Bob Marley’s position as the King of Reggae was undisputed and could never have been disputed. He was truly a master of his craft in every sense. Among many soul lifting albums of music that Marley contributed to global Art and Entertainment, EXODUS is in a remarkable class of its own. In this 35th anniversary tribute, Bayo Daramola celebrates the merits of the superlative EXODUS.

It was on the eve of the turn of the millennium in 1999 when the reputable and authoritative TIME Magazine resoundingly honoured the memory of Robert Nesta Marley by declaring his EXODUS LP as the greatest album of the musically flamboyant 20th century.

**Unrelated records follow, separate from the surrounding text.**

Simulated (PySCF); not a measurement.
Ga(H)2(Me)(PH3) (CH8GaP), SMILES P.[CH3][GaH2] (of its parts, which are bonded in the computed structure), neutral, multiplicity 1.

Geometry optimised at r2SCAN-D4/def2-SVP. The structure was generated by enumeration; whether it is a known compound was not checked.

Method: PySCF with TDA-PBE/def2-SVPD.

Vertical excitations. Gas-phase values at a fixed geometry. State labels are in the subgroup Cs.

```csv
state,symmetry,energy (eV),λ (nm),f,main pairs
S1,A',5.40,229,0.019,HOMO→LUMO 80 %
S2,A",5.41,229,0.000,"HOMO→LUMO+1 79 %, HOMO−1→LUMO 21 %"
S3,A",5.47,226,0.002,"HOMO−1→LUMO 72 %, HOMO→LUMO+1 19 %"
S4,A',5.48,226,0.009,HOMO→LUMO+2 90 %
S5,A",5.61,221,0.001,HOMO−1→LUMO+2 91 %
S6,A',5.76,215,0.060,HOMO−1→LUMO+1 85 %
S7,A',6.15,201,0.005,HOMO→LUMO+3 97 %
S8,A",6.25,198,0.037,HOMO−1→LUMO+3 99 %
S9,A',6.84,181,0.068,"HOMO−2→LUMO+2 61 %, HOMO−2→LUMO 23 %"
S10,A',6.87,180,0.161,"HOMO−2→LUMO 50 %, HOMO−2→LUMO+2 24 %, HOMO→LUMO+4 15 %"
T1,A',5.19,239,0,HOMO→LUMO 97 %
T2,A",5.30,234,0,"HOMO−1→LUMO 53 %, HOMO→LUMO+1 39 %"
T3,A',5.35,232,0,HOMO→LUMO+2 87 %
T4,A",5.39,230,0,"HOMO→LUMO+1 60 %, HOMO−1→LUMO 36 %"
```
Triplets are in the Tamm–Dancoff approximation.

Later in 2001, the TV network VH1 would name the same Exodus as the 26th greatest album of all time and, in 2003, the album was ranked No. 129 on the Rolling Stone Magazine’s list of the 500 greatest albums of all time, just to cite a few of the most notable accolades showered on Nesta Marley’s Exodus. Checking out the merits of Exodus should be rewarding. A close look at factors that gave it a distinctive rank with the experts should be thrilling since the triumph of Exodus was not a fluke. It happened for concrete reasons.

When it appeared freshly on the global music orbit on June 3, 1977, the 10-Track vinyl represented a major career breakthrough for Bob Marley and the Wailers (BMW.) This was then a brand new musical release that richly blended vociferous protest anthems like Natural Mystic, Heathen, So Much things to Say and Guiltiness with bouncy and alluring Lovers’ Rock renditions like Waiting In Vain, Three Little Birds and
Turn Your Lights down Low.

Ironically, in the Western media, a good measure of doubt, anxiety and uncertainty typified the initial sentiments with which music and entertainment industry pundits received Exodus. Some of these opinion molders in the art and music sphere in Europe, America and Japan were simply dissatisfied at first with what was described as an obvious absence of drama, street flavor and socio-psychological intrigue in the songs of Exodus.

Insofar as some of them were concerned, these vital elements: drama, street flavor and emotional intrigue triggered by the infusion of the unexpected are the factors that carry indelible responsibility for the enduring attractiveness of well known BMW hits like Mr. Brown, Duppy Conqueror, Johnny Was, I Shot the Sheriff, Concrete Jungle, Kinky Reggae and Keep on Moving.

For the reason that the story telling element contributes ultimately to lyrical beauty and vocal delivery impacting in song composition, there remains a valid sense in which these worries and concerns may be accepted as legitimate in the main. Yet, whatever Exodus may have lacked due to absence of heightened dramatic episodes in the mix, it made up for by its crystal clear brilliance in other meritorious angles of artistic appeal.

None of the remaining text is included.